In the 21st Century, many Somalis remain more loyal to their clans than to the idea of a national Somali identity.
In the 21 st Century, many Somalis remain more loyal to their clans than to the ideas of a Somali national identity. Native Somalis speak the same language, practice Islam, and share the same culture. The people are divided into clans which form the basis of organization in the country's social structure. The larger of these clans are dominated by powerful warlords who have played key roles in the conflicts that have rocked Somalia for decades.

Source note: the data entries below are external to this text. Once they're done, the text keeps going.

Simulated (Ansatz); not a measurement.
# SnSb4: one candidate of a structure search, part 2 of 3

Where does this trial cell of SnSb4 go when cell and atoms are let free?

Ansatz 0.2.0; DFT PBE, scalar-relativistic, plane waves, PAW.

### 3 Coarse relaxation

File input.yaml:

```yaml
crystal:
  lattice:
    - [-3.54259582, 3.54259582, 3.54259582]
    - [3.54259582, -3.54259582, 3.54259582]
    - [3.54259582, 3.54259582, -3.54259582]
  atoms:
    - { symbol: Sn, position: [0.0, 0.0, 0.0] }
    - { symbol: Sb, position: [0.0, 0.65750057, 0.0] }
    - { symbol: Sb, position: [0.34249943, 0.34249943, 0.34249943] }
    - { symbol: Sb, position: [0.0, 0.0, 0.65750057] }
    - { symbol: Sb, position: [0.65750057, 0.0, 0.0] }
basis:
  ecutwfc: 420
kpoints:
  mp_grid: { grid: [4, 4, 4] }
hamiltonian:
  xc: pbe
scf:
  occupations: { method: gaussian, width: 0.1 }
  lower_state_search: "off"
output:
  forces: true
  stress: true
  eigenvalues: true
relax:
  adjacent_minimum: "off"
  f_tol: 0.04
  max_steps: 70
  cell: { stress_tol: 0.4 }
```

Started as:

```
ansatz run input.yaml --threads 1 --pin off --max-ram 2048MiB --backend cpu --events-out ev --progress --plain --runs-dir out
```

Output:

10. Historic Divisions of Somalis into Clans -
The Somali people trace their ancestry back to the Hamitic people who settled on the country's two rivers from Central Africa. These groups of people interacted with Arab traders who introduced Islam to the region. The Arabs intermarried with the migrating Hamitic people to give rise to the Somali ethnicity. After marrying the local women, the Arabs established patrilineal clan structures. The clans use the customary law to maintain order and the four dominant clans are Hawiye, Darod, Isaaq, and Dir. The common native Somali can trace his/her individual heritage generations back.
9. Isaaq -
The Isaaq clan traces their heritage to Shaykh Ishaq ibn Ahmad al-Hashimi, who settled in the ancient Somalian city of Maydh from Arabia. The clan populates northwestern Somalia and has declared the region independent and named it Somaliland. The Isaaqs were colonized by the British, and they have their own administrative, economic, and security structure.
8. Hawiye -
The Hawiye clan populates Southern and Central Somalia, including the capital Mogadishu. The clan's forefather is Irir Sammale, and its sub-groups include the Degodia, Ceyr, Murosade, Ajuran, and Hawadle. The Hawiye have been major players in the country's conflicts in a bid to achieve political power.
7. Dir -
The Dir clan inhabits the northern parts of Somalia and includes subgroups such as the Akisho, Gurgure, Surre, Issa, Barsuug, and the Biimaal. The Biimal populate the southern part of the country and are famous for leading an extended resistance on Italian resistance. This clan is also spread out in the neighboring countries of Ethiopia, Djibouti, and Kenya.
6. Darod -
The Darod clan has formed an autonomous region named Puntland, complete with its own President and system of administration. The clan traces its ancestry to Abdirahman bin Isma'il al- Jabarti, a descendant of Prophet Muhammad. The clan inhabits the northern region, with communities in Gedo and Kismayo and its subgroups being the Harti, Ogaden, and the Marehan. The Darod remain suspicious of the Southern clans, and this has hindered political unification of Somali.
5. Digil Rahanweyn -
The Digil Rahanweyn is part of the larger Rahanweyn clan and has seven subgroups including the Garre, Geledi, Tunni, Bagadi, and Jiida. This clan is mainly comprised of coastal and farming communities.
4. Mirifle Rahanweyn -
The Mirifle Rahanweyn clan inhabits the fertile parts of the country where they engage in pastoralism as well as agriculture. They speak their version of the Somali language known as maay maay and are divided into 21 sub-clans.
3. Non-Somalis Living in Somalia -
Across the country are small communities of Arabs, Indians, and Pakistanis who mainly engage in shop-keeping and Italians who participate in teaching and banana production. African immigrants in the country are comprised of Ethiopians and other Bantu-speaking communities.
2. Inter-Clan Relations in Somalia -
Inter-clan rivalries have characterized much of the country's landscape since independence. The dominant clans engage in the context of mutual suspicion and mistrust regarding political power. Somalia is currently composed of territories, each controlled by powerful clans.
1. Outlook for the Future of Somali Identity -
The idea of a successful unitary government in Somalia remains largely elusive as territories continue to self-govern and declare independence. The clan structure has been woven deep into the country's society over an extended period of, time and it remains the primary factor for identity in Somalia.